McGlinchey Commercial Law Bulletin
Is My Contract Specific Enough to be Enforceable?Read Time: 5 mins
McGlinchey’s Commercial Law Bulletin is a biweekly update of recent, unique, and impactful cases in state and federal courts in the area of commercial litigation.
Bova v. B&J Pools, Inc., 7th Dist. Mahoning, No. 2023-Ohio-1680.
In this appeal, the Seventh Appellate District affirmed in part and reversed in part the trial court’s decision following a bench trial finding that the defendant was liable for breach of contract and unjust enrichment because no evidence was presented to establish that the defendant had been unjustly enriched.
The Bullet Point: To prove an unjust enrichment claim, the plaintiff must prove: (1) he conferred a benefit on the defendant; (2) the defendant knew of the benefit; (3) the defendant retained the benefit under circumstances where it would be unjust for him to retain that benefit without payment. Generally, the doctrine of unjust enrichment is “inapplicable if an express agreement existed concerning the services for which compensation is sought; [and] the parameters of the agreement limit the parties’ recovery, in the absence of bad faith, fraud or illegality.” However, both claims may be viable when evidence is presented at trial that a party breached the contract and was unjustly enriched by separate conduct.

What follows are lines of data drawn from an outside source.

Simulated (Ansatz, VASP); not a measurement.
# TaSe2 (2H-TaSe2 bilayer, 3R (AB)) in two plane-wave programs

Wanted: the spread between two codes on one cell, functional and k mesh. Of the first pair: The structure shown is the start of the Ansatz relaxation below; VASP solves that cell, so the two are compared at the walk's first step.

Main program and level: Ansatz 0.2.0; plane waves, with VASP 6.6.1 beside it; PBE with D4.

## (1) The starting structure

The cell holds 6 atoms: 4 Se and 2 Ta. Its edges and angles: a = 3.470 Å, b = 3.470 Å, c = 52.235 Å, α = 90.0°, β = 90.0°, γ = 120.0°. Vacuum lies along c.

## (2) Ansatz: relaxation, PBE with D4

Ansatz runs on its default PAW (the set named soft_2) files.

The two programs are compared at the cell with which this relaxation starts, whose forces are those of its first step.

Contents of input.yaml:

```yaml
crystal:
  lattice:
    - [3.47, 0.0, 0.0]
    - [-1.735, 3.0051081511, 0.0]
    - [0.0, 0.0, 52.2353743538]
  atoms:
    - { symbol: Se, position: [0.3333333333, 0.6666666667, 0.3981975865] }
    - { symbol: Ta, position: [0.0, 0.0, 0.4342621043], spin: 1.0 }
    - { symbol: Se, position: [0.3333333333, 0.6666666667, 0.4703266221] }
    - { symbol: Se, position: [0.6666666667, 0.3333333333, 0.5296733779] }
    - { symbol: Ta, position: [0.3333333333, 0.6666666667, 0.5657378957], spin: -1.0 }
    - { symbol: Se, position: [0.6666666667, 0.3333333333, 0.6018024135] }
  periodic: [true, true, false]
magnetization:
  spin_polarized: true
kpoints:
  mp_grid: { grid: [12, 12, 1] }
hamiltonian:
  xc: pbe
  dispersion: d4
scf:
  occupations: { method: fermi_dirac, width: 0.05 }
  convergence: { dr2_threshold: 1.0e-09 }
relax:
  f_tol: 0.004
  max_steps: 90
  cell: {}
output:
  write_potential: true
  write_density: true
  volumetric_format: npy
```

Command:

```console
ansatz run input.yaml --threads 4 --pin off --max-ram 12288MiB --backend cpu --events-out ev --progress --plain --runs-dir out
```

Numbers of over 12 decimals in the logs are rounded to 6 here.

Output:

The Basis for an Enforceable Contract
Danzinger & De Llano, LLP v. Morgan Verkamp, LLC et. al., 1st Dist. Hamilton No. 2023-Ohio-1728.
In this appeal, the First Appellate District affirmed the trial court’s decision to grant the defendant’s motion to dismiss on the plaintiff’s attempt to recover attorney’s fees, finding that no enforceable contract existed between the parties.
The Bullet Point: To establish a claim for breach of contract, a plaintiff must show the existence of a contract, performance by the plaintiff, breach by the defendant, and resulting damage or loss to the plaintiff. For a contract to exist, there must be an offer, acceptance, and consideration. The alleged contract must also reflect the essential terms with definiteness and certainty, as there must be a meeting of the minds as to all essential terms. In other words, the parties must have a “distinct and common intention” that is communicated by each other to the other in order for an enforceable contract to exist.
Breach of Fiduciary Duty
Hoffman v. Atlas Title Sol., LTD., 3rd Dist. Union No. 2023-Ohio-1706.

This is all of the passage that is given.